I promised the management of this restaurant that I would write this review to warn any customers who might consider eating at this restaurant that the restaurants policy is basically “eat here at your own risk!”.

My wife and I had just arrived in Florence to visit our son who is studying abroad and he suggested we try Trattoria Za Za for lunch. The restaurant was full but we were seated by the hostess in the outdoor (covered) section in the middle of this area and were catching up with our son and having lunch. As we were finishing our meal a young woman approached our table and began begging for money. Needless to say, we were rather taken aback that at a nice establishment they would allow people to come in and beg at the tables. We were looking around for the hostess or wait staff to intercede but no one did (despite approximately 10 wait staff walking around and through the area). We asked the woman to leave and she remained at our table for almost a minute showing us a paper menu and indicating (She did not apparently speak English) that she wanted some food on the menu. At one point she put the menu on the table over my wife’s phone and then picked up the menu and my wife’s the phone (Under the menu) and casually walked off and out of the restaurant. By the time we realized that she had stolen the phone she had left the restaurant. As one can see from the video )Link below) this woman, who was later identified by the staff as a gypsy, walked directly past the hostess to get in and out, was passed by multiple staff of the restaurant and was allowed to stand and beg in their restaurant for some time.

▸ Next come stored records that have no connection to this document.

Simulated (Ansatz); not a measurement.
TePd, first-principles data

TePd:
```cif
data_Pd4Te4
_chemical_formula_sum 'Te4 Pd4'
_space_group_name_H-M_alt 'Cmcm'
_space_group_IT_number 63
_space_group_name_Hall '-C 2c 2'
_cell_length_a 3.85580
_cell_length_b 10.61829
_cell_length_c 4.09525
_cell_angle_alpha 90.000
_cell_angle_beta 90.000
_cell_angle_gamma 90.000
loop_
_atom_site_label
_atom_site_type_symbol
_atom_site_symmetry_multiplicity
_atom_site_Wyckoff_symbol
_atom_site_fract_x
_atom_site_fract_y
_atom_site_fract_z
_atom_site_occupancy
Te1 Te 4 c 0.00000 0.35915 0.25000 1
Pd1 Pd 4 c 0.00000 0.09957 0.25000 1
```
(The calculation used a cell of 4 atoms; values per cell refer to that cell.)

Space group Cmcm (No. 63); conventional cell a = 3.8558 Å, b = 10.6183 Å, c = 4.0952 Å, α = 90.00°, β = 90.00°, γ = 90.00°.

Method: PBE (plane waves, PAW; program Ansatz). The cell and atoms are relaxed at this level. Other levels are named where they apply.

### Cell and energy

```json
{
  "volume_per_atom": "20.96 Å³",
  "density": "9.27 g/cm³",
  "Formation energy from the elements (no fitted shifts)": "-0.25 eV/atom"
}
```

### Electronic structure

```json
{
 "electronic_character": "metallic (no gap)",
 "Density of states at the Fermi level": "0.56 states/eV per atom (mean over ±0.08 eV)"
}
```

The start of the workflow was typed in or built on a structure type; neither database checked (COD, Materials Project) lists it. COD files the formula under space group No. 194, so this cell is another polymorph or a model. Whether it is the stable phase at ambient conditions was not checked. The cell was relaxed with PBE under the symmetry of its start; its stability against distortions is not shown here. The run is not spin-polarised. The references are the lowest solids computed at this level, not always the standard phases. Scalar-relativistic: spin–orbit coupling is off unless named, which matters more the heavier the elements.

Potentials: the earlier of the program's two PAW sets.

When we realized the phone was gone we immediately notified the staff at the restaurant and were told that they did not think the police would come for the theft of a phone (brand new iPhone) but we insisted. We were then told that the video surveillance could not be accessed until the following day as the person who manages the surveillance cameras was away until then. We insisted someone come and the company sent someone who was able to pull up the video (below) of the woman stealing the phone. While we showed the police they indicated there was little chance that they would apprehend this person or retrieve the phone

While we waited for the police to come and take a report and the video surveillance to be downloaded we were told that the woman was a gypsy and that they have staff members at both entrances to “shoo them away” because “they will steal anything.” When we asked why this woman was allowed in the restaurant to beg at the tables and steal from the customers we were told, ”Italy laws are different than in America. People can come and go wherever they want.” I apprised them freedom of movement is true for many countries in Europe and certainly in America but there are certainly limits to this as well. They followed up by defining that because of these “laws” the restaurant had no responsibility for the theft of the phone. We questioned this policy noting that indeed if they knew there were potential threats, they took efforts to minimize those threats (e.g. their employees are to shoo the gypsies away and they were told to be vigilant for their presence) and that the staff was aware this was a problem that indeed they did have responsibility to their clientele to keep thieves from violating them while they are in their restaurant or, at a minimum, if they cannot control the flow of people or thieves in their restaurant they had a duty to warn potential patrons of this problem so they could act accordingly to protect themselves. They disagreed and indicated that they had no responsibility to protect their customers from this form of violation.

This being the case my wife and I are compelled to write this review and warn as many people who read this that if you eat at this restaurant you have to do so at your own risk as not only will they not protect you from having your valuables stolen, but if it occurs they will take no responsibility.